Re: [PATCH] rcu: Is it safe to enter an RCU read-side criticalsection?

From: Paul E. McKenney
Date: Fri Sep 06 2013 - 13:41:30 EST


On Fri, Sep 06, 2013 at 10:21:28AM -0700, Eric Dumazet wrote:
> On Fri, 2013-09-06 at 08:18 -0700, Paul E. McKenney wrote:
>
> > int rcu_is_cpu_idle(void)
> > {
> > int ret;
> >
> > preempt_disable();
> > ret = (atomic_read(&__get_cpu_var(rcu_dynticks).dynticks) & 0x1) == 0;
> > preempt_enable();
> > return ret;
> > }
>
> Paul I find this very confusing.
>
> If caller doesn't have preemption disabled, what could be the meaning of
> this rcu_is_cpu_idle() call ?
>
> Its result is meaningless if suddenly thread is preempted, so what is
> the point ?
>
> Sorry if this is obvious to you.

It is a completely fair question. In fact, this might well now be
pointing to a bug given NO_HZ_FULL.

The assumption is that if you don't have preemption disabled, you had
better be running on a CPU that RCU is paying attention to. The rationale
involves preemptible RCU.

Suppose that you just did rcu_read_lock() on a CPU that RCU is paying
attention to. All is well, and rcu_is_cpu_idle() will return false, as
expected. Suppose now that it is possible to be preempted and suddenly
find yourself running on a CPU that RCU is not paying attention to.
This would have the effect of making your RCU read-side critical section
be ignored. Therefore, it had better not be possible to be preempted
from a CPU to which RCU is paying attention to a CPU that RCU is ignoring.

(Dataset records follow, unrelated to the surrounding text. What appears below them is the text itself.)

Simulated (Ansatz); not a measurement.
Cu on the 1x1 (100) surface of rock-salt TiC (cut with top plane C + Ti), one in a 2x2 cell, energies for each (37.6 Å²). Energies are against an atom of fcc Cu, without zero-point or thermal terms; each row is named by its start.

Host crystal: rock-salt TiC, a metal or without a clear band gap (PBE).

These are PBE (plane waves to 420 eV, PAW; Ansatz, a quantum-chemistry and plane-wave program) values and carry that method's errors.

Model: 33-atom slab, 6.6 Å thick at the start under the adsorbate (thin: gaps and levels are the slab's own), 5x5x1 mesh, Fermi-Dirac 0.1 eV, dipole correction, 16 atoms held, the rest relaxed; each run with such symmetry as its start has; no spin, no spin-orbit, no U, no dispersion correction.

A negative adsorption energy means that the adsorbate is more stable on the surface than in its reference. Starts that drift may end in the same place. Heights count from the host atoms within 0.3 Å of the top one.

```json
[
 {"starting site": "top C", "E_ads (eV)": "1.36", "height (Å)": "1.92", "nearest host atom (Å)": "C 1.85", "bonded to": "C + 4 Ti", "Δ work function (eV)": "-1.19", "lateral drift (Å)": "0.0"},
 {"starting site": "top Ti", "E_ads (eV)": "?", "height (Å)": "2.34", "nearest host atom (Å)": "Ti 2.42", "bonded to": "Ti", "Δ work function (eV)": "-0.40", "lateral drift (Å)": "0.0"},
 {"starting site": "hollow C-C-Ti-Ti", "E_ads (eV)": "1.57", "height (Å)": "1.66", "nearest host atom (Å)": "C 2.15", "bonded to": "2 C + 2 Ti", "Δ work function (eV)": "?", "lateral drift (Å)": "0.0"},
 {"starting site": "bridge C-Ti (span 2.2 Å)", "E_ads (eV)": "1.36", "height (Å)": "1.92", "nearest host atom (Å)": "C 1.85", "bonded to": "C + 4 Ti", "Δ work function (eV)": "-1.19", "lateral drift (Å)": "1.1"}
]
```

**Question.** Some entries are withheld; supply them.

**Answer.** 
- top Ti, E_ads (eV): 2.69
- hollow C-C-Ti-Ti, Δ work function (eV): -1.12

So if rcu_is_cpu_idle() returns false, you had better be guaranteed
that whatever CPU you are running on (which might well be a different
one than the rcu_is_cpu_idle() was running on) is being watched by RCU.

So, Frederic, does this still work with NO_HZ_FULL? If not, I believe
we have a bigger problem than the preempt_disable() in rcu_is_cpu_idle()!